I have a situation where I have to dynamically create my SQL strings and I'm trying to use paramaters and sp_executesql where possible so I can reuse query plans. In doing lots of reading online and personal experience I have found "NOT IN"s and "INNER/LEFT JOIN"s to be slow performers and expensive when the base (left-most) table is large (1.5M rows with like 50 columns). I also have read that using any type of function should be avoided as it slows down queries, so I'm wondering which is worse?

I have used this workaround in the past, although I'm not sure it's the best thing to do, to avoid using a "NOT IN" with a list of items when, for example I'm passing in a list of 3 character strings with, for example a pipe delimiter (only between elements):

LEN(@param1) = LEN(REPLACE(@param1, [col], '')) 

instead of:

[col] NOT IN('ABD', 'RDF', 'TRM', 'HYP', 'UOE') 

...imagine the list of strings being 1 to about 80 possible values long, and this method doesn't lend it self to paraterization either.

In this example I can use "=" for a NOT IN and I would use a traditional list technique for my IN, or != if that is a faster although I doubt it. Is this faster than using the NOT IN?

As a possible third alternative, what if I knew all the other possibilities (the IN possabilities, which could potentially be 80-95x longer list) and pass those instead; this would be done in the application's Business Layer as to take the workload off of the SQL Server. Not a very good possability for query plan reuse but if it shaves a sec or two off a big nasty query, why the hell not.
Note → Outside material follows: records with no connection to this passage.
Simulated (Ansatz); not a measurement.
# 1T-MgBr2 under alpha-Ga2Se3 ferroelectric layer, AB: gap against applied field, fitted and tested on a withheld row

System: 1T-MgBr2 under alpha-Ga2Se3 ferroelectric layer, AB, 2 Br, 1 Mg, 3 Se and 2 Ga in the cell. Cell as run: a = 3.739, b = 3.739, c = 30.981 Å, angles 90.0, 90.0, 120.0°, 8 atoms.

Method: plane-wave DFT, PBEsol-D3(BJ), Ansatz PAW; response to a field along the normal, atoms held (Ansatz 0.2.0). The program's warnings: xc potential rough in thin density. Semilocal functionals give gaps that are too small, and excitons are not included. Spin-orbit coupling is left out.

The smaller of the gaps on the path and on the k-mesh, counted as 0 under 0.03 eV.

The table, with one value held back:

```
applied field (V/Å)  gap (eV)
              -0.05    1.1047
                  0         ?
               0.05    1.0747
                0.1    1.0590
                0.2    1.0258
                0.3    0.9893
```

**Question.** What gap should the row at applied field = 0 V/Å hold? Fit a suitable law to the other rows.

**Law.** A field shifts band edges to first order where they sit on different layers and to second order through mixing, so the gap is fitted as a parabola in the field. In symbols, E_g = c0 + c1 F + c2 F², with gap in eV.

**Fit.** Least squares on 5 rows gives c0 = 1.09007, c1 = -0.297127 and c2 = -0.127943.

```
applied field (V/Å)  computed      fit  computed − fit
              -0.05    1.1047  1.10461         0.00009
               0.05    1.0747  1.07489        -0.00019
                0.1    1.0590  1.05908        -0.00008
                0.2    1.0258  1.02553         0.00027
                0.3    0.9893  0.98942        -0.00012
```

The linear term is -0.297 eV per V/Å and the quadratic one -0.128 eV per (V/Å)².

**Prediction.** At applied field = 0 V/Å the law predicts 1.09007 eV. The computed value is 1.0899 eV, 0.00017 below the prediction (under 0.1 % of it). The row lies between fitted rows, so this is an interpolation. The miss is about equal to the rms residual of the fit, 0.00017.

I'm also adept at SQL CLR function creation. Since the above is string manipulation would a CLR function be best?

Thoughts?

Thanks in advance for any and all help/advice/etc.

+2  A: 

I have found "NOT IN"s and "INNER/LEFT JOIN"s to be slow performers and expensive when the base (left-most) table is large

It shouldn't be slow if you indexed your table correctly. Something that can make the query slow is if you have a dependent subquery. That is, the query must be re-evaluated for each row in the table because the subquery references values from the outer query.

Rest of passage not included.